However, we are not told the initial number of stones. The goal is to choose the smallest possible starting value so that the entire sequence can be executed without ever trying to remove from an empty pile, and then compute what the final pile size would be after applying all operations.

The difficulty is that the starting value affects feasibility. If we start too low, some prefix of removals will become impossible. If we start too high, the final value will also be higher than necessary. We need the minimum starting value that avoids invalid states, and then compute the resulting ending value.

The constraint $n \le 100$ is small enough that any linear scan or prefix simulation is sufficient. Even a quadratic brute force over possible starting values would be acceptable, but unnecessary.

A subtle edge case appears when the sequence begins with removals. For example, input --- forces the initial pile to be at least 3, otherwise the first operation already fails. Another case is mixed sequences like -+--, where early increments may or may not offset later drops depending on the initial offset. A naive simulation that assumes starting from zero and only “fixes” invalid states locally can underestimate the required initial value.

Approaches

A brute-force strategy tries all possible initial pile sizes. For each candidate starting value $x$, we simulate the sequence: we add 1 for + and subtract 1 for -, rejecting any simulation where the pile becomes negative. Among valid $x$, we pick the smallest and compute the final result.

This works because the state space is tiny, but it is inefficient in spirit since we may simulate up to $n$ operations for each candidate $x$, and $x$ itself can go up to $n$. This leads to an $O(n^2)$ simulation, which is still fine here but hides the real structure.

The key observation is that the only thing that matters is how low the prefix sum of operations goes if we start from zero. Each - decreases the balance, each + increases it. If we define a running balance starting at zero, the minimum value it ever reaches tells us how much we must shift the whole process upward so that it never becomes negative.

If the minimum prefix sum is $m$, then we need to start with at least $-m$ stones to ensure validity. After that shift, the final result is simply the total sum of all operations plus this offset, but since we only need the minimum final pile size, it collapses to a direct computation.
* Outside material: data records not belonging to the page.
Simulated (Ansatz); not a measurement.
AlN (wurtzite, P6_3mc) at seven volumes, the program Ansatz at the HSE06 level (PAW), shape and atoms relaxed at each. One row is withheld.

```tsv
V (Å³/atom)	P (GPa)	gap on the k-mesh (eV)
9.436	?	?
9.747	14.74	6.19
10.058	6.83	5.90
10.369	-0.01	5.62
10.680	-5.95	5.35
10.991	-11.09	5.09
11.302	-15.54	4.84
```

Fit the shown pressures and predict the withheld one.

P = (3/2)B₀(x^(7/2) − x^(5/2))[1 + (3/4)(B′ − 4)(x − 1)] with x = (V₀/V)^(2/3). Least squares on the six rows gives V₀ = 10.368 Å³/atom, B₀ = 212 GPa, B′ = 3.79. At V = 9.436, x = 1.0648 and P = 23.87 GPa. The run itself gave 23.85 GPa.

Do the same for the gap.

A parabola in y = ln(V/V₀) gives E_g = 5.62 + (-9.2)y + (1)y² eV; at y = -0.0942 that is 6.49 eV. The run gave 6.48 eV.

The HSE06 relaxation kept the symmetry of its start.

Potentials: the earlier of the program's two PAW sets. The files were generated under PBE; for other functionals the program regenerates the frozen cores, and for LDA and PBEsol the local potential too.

Approach Time Complexity Space Complexity Verdict
Brute Force O(n²) O(1) Accepted but unnecessary
Optimal O(n) O(1) Accepted

Algorithm Walkthrough

We interpret + as +1 and - as -1 and track a running prefix sum as if the initial pile were zero.

  1. Initialize a variable balance = 0, which represents current stones relative to an unknown baseline. This simulates starting from zero.
  2. Initialize min_balance = 0, which records the lowest prefix value encountered during the scan. This captures how far below zero the sequence ever tries to go.
  3. Scan the string from left to right. For each character:

If it is +, increment balance by 1. If it is -, decrement balance by 1. 4. After updating balance, update min_balance = min(min_balance, balance). This tracks the deepest deficit the sequence would cause if we started from zero. 5. After processing all operations, the minimum starting stones required is -min_balance. This shifts the entire trajectory so that the lowest point becomes zero. 6. The final pile size is simply the adjusted ending balance, which equals total sum plus the required offset. Since final balance from zero is known, we directly compute it as balance - min_balance.

Why it works

The prefix sum describes how the pile would evolve if we started from zero. Any negative prefix value corresponds to an impossible intermediate state. Adding a constant offset to the initial pile shifts the entire prefix curve upward without changing relative differences between states. The smallest offset that makes all prefixes non-negative is exactly the absolute value of the minimum prefix sum. Once shifted, the final state is uniquely determined, so this construction yields the minimal valid starting configuration and therefore the minimal possible final pile size.

Python Solution

import sys
input = sys.stdin.readline

s = input().strip()

balance = 0
min_balance = 0

for ch in s:
    if ch == '+':
        balance += 1
    else:
        balance -= 1
    if balance < min_balance:
        min_balance = balance

# minimal initial stones needed
start = -min_balance

# final stones after all operations
print(balance + start)

The code tracks the same prefix process described in the algorithm. The balance variable represents the net effect of operations, while min_balance captures the worst deficit. The computed start is the minimal safe offset that prevents any intermediate negative pile size. Adding it to the final balance gives the smallest achievable ending pile.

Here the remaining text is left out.